Wednesday, April 12, 2017

Broadway Diary 1: Significant Other at the Booth Theatre

Richard and I are in New York City for five days taking in the sights and seeing some plays before I have to go back into rehearsal for the remount of my own play. It's a rich spring season of openings in the city, both on Broadway and off. So notwithstanding that we've booked five shows in four days, we still had to make some tough choices in terms of what to see. To that end, we decided to limit ourselves to the bigger houses of Broadway, and to only one revival. And because I also want to get to a bunch of galleries and other activities while in the Big Apple, I will only be offering minor synopses of what we see.
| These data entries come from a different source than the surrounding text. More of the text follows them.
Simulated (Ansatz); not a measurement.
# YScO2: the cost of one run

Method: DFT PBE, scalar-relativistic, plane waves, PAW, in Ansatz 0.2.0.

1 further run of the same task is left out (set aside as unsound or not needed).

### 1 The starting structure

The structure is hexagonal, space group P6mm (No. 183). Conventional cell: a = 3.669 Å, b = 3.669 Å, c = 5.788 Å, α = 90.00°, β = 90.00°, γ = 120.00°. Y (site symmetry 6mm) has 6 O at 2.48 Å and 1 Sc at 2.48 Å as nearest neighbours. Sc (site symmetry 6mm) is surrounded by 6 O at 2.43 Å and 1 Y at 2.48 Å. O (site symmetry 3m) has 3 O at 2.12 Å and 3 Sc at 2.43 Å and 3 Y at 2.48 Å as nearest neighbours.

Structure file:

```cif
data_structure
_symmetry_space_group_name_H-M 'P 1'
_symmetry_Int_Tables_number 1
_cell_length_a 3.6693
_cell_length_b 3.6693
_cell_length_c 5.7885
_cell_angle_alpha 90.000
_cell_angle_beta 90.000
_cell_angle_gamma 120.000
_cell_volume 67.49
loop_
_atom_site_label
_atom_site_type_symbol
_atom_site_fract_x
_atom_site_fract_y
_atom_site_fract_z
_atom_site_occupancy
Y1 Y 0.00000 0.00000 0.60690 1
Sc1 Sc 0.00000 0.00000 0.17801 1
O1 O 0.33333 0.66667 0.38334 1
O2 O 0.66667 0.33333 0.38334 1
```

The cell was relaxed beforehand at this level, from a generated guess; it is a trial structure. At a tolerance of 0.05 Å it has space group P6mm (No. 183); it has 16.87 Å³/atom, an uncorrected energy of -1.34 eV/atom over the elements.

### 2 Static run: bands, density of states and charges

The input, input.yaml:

First up was last night's Significant Other, a new play by Joshua Harmon that opened earlier this year following a successful run off-Broadway at the Roundabout Theatre. It focuses on Jordan Berman (Gideon Glick), a 29-year old gay man in New York whose three best girlfriends from college (Sas Goldberg, Rebecca Naomi Jones, and Lindsay Mendez) are all marrying off, sending him into a tailspin of despair about his less than robust "social life," to quote Jordan's grandmother (Barbara Barrie). As written by Harmon, Jordan is a neurotic Jewish romantic who initially pines from afar for his handsome new co-worker, Will (John Behlmann), and then, following a date whose ending goes awry, impulsively declares his feelings in an email his girlfriends have counselled him not to send. Jordan might have come across as a walking cliche, and the play itself as a slight gay romantic comedy, were it not for Glick's amazing lead performance and those moments when Harmon's writing and Trip Cullman's sharp direction reveal the sincerity with which they are pitching Jordan's quest for a soulmate.

Glick, a twitchy, manic bundle of raw energy, is in every scene of the play and his face registers Jordan's see-saw emotions with utter naturalness and often stark pathos. There is a moment, early in the play, when he describes to his best bestie, Laura (an equally terrific Mendez), the entirety of Will's body (spied in his swimming trunks at an office pool party). Not only does Glick convey Jordan's besottedness with a total lack of self-consciousness, but the description itself is some of the best writing about the male body I have heard in a long time. Later, in the climax of the play, when these same two characters come to an angry impasse about Laura's impending marriage to Tony (also played by Behlmann), and Jordan's accompanying feelings of abandonment, Glick and Mendez are likewise able to make the stakes of what at first glance might appear a terribly white bourgeois argument seem real. Which is also to say that the play, which is definitely not aiming to make any major political statement, is a lot more profound than at first it might seem.